From top: Emergency Beds for homeless people set up in St Catherine’s Community Sports Centre, Dublin 8 by the Peter McVerry Trust yesterday; Dr Rory Hearne
Homelessness continues to rise and tens of thousands more face potential homelessness from vulture fund take-over of mortgages in arrears.
Despite all the policy documents and plans – the housing and homelessness crisis continues to worsen. And this is five years into an economic ‘recovery’ and the fastest growth rates in Europe.
Despite all the claims of ‘complexity’ the reason we are in this crisis is relatively straightforward, as are the solutions.
The cause lies in the fact that successive governments for almost thirty years have withdrawn from the state directly building and supporting the provision of social and affordable housing.

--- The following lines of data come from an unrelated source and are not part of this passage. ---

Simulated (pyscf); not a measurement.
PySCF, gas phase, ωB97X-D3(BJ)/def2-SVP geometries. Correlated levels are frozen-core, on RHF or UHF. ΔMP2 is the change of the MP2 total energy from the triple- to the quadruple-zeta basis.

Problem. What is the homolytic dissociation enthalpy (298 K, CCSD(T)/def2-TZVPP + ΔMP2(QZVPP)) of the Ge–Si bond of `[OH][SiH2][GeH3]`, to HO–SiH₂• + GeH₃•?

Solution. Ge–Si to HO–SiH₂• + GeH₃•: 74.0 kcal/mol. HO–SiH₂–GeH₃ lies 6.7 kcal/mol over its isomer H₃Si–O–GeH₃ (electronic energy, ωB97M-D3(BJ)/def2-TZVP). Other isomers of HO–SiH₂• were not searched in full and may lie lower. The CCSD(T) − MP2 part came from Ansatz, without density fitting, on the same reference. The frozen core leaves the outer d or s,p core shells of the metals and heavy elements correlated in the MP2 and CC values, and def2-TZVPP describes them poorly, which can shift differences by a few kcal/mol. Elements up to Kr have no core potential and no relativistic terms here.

The years of austerity (2008-2015) saw that policy brought to its ultimate conclusion – the effective cessation of building of social and affordable housing.
The other cause is the prioritisation of the interests of Irish banks, financial institutions and property investors (landlords, developers, vulture funds, Real Estate Investment Funds etc) over the housing needs of people.
Finally, the problem is housing policy is driven by financial and economic goals rather than fulfilling the housing needs and right to housing of our population.
The result – we now rely principally on the private market to supply housing in Ireland.
The problem – the private housing market is made up of multiple competing interests and is inherently dysfunctional, uncoordinated, inefficient and fails to provide ‘affordable’ housing – as its goal is to maximise profits and, therefore, prices and rents.
The result – unacceptable levels of homelessness. Which continue to rise year after year. The latest homelessness figures show another indictment of the continued failure of government policy to deal with crisis.

In the two years since Jan 2016 there are additional 1,437 children homeless – a 78% increase in that two years. That means over two children were made newly homeless every day in this two years.
The figures also show the expanding geographical reach of the homelessness crisis as homelessness increased in 22 out of 26 counties including Dublin, Kildare, Meath, Wicklow, Laois, Westmeath, Limerick, Louth, Monaghan, Cavan, Donegal (where it increased by 37%), Waterford (15%), Carlow, Kilkenny, Tipperary, Wexford, Cork, Kerry, Galway, Mayo and Roscommon.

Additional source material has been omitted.